Matthew Josephson

The Origin of the Trusts

(1934)

 



Note

Matthew Josephson presents here the arrival of the trusts as an instrument, invented by the banking and business élite, for controlling the market and avoid "ruinous competition". The process of concentration and centralization of control would re-shape the scenario of the American economy for the decades to come, away from the classic model of a capitalism made of entrepreneurs operating in a free competitive market.

 


 

Up to 1881 the forty-odd companies controlled by Rockefeller and his partners formed a kind of entente cordiale bound by interchange of stock. This form of union being found inadequate or impermanent, the counsel of the Standard Oil Company, Samuel C. T. Dodd, came forward with his idea of the Trust. By a secret agreement of 1882, all the existing thirty-seven stockholders in the divers enterprises of refining, piping, buying or selling oil conveyed their shares "in trust" to nine Trustees: John and William Rockefeller, O. H. Payne, Charles Pratt, Henry Flagler, John Archbold, W. G. Warden, Jabez Bostwick and Benjamin Brewster. The various stockholders then received "trust certificates" in denominations of $100 in return for the shares they had deposited; while the Trustees, controlling two-thirds of all the shares, became the direct stockholders of all the companies in the system, empowered to serve as directors thereof, holding in their hands final control of all the properties. The Trustees could dissolve any corporations within the system and organize new ones in each state, such as the Standard Oil of New Jersey, or the Standard Oil of New York. Nor could any outsiders or newly arrived stockholders have any voice in the affairs of the various companies. The Trustees formed a kind of supreme council giving a centralized direction to their industry.
Such was the first great Trust; thus was evolved the harmonious management of huge aggregations of capital, and the technique for large-scale industry.

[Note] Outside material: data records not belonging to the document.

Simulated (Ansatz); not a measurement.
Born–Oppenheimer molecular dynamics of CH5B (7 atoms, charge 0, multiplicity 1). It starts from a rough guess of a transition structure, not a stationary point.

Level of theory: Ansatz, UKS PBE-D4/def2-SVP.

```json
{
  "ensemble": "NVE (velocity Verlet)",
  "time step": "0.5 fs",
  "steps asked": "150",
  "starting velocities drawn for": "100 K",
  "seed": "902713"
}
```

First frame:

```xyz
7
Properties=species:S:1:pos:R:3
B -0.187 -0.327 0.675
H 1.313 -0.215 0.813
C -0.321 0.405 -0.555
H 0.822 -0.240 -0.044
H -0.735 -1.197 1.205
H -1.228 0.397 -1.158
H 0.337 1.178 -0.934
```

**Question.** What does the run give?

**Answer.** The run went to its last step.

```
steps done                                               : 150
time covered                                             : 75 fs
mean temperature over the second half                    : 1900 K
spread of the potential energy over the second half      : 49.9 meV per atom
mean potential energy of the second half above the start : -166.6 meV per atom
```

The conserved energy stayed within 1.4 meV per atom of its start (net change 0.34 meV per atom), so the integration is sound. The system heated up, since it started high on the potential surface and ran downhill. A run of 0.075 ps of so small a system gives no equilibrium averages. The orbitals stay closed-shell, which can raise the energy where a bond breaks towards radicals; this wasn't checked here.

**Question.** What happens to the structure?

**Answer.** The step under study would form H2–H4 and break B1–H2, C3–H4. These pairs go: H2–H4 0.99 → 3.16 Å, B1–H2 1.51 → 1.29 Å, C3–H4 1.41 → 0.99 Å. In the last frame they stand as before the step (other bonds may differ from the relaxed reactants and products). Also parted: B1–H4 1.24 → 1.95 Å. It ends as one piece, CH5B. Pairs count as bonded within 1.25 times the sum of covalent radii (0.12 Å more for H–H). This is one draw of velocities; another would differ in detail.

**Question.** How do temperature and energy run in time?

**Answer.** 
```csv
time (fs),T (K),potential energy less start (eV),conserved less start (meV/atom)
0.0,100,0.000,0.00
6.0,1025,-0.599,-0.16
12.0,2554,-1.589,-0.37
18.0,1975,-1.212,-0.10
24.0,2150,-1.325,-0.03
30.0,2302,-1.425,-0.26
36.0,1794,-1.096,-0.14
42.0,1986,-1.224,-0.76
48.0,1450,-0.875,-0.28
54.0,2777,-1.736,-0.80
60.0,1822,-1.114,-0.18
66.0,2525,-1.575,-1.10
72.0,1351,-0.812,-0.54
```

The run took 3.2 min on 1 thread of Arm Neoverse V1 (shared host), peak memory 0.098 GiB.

Dodd, the resourceful philosopher of monopoly, defended his beautiful legal structure of the "Standard Oil Trust" both in a pamphlet of 1888 and in an argument before a Congressional committee of that year. It was but the outcome of a crying need for centralized control of the oil business, he argued. Out of disastrous conditions had come "cooperation and association among the refiners, resulting eventually in the Standard Oil Trust [which] enabled· the refiners so cooperating to reduce the price of petroleum products, and thus benefit the public to a very marked degree.
In these arguments, learned economists of the time, such as Professor Hadley, supported Dodd. The Trust, as perfected monopoly, pointed the way to the future organization of all industry, and abolished « ruinous competition. » [*]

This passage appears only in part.